Keeping Voat's data when Voat shuts down

Keeping Voat's data when Voat shuts down (SearchVoat)

submitted 4.3 years ago by SearchVoat

SearchVoat.co is an independent website not associated with Voat, Inc.

SearchVoat.co is not going to shut down in the foreseeable future.
SearchVoat.co already has a complete* backup of Voat's submissions and comments. This data does not generally include up/downvotes.
You can retrieve a copy of a Voat submission, including comments, by replacing voat.co in the submission URL with searchvoat.co. For example, this post is at https://voat.co/v/SearchVoat/4170146 and you can retrieve a backup at https://searchvoat.co/v/SearchVoat/4170146.
You can choose to download results from SearchVoat.co in CSV or JSON format, by selecting those options when you do a search. These downloads include up to 240 posts, but you cannot specify a page number, so narrow your search if you want more than 240 posts at a time. (EDIT: Just noticed that this only works for submissions, not comments. Will add this facility for comments soon.)
I will add a shortcut to the SearchVoat.co front page to one or more Voat post mortem discussion forums TBA. Suggestions please.
If you want to delete your posts from SearchVoat, make sure you delete them from Voat before Voat shuts down then go to SearchVoat and hit edit/delete.
EDIT: I am sending unique individual passwords to Voat users by DM so they can prove who they used to be on Voat. See here: https://voat.co/v/SearchVoat/4170476

^{* 99.9% complete; missing a few comments before July 2017}

116 comments

You are viewing a single comment's thread.

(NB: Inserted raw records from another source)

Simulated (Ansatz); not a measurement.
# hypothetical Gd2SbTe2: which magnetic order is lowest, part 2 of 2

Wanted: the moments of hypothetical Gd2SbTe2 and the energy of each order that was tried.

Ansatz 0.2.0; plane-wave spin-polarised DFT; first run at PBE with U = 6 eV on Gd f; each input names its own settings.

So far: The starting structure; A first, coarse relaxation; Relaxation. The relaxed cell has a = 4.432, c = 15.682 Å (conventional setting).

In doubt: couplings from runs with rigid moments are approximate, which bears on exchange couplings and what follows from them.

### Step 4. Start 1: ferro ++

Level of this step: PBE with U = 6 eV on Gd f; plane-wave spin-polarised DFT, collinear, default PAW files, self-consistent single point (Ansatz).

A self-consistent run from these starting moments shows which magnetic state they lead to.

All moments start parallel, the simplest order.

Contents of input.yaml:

view the rest of the comments →

Germ22 4.3 years ago

So how exactly could i download ALL of voat? And how much data would it be? And can the format then still be used like it was still a website but on my pc?

link

hang_em_high 4.3 years ago

Any ballpark idea on how much space that would take up? Not sure I have the HDD space even if I knew how to do it.

link

thor7 4.3 years ago

Probably a few gigabytes if you're scaping it in a few optimized/efficient way. As in, parsing the data and feeding stuff into your own SQL database. You'd essentially be rebuilding the backend database through scraping. It would be a good load on the server, but you'd only have to do it once, and you can then share it with whoever. Even in the event of complete noncompliance/non-help from Voat admins, it would absolutely work. If it wasn't so short notice this is something I would've happily built.

link

hang_em_high 4.3 years ago

Great info. Sounds like it would have been a fun project. I figure if I have to ask 3 days probably isn't going to be enough. Maybe the next place I go to I can build something like this. It would be really cool to be able to archive only the subs I care about. What sort of database pattern would you use for forums? Some sort of star schema with users, forums, submissions, etc tables?

link

thor7 4.3 years ago

I'd do something like this: https://files.catbox.moe/gc6wpn.png It may not be 100% correct, as I'm running on 5 hours and some change of sleep, but that should definitely point you in the right direction. There is only a handful of values you need to account for.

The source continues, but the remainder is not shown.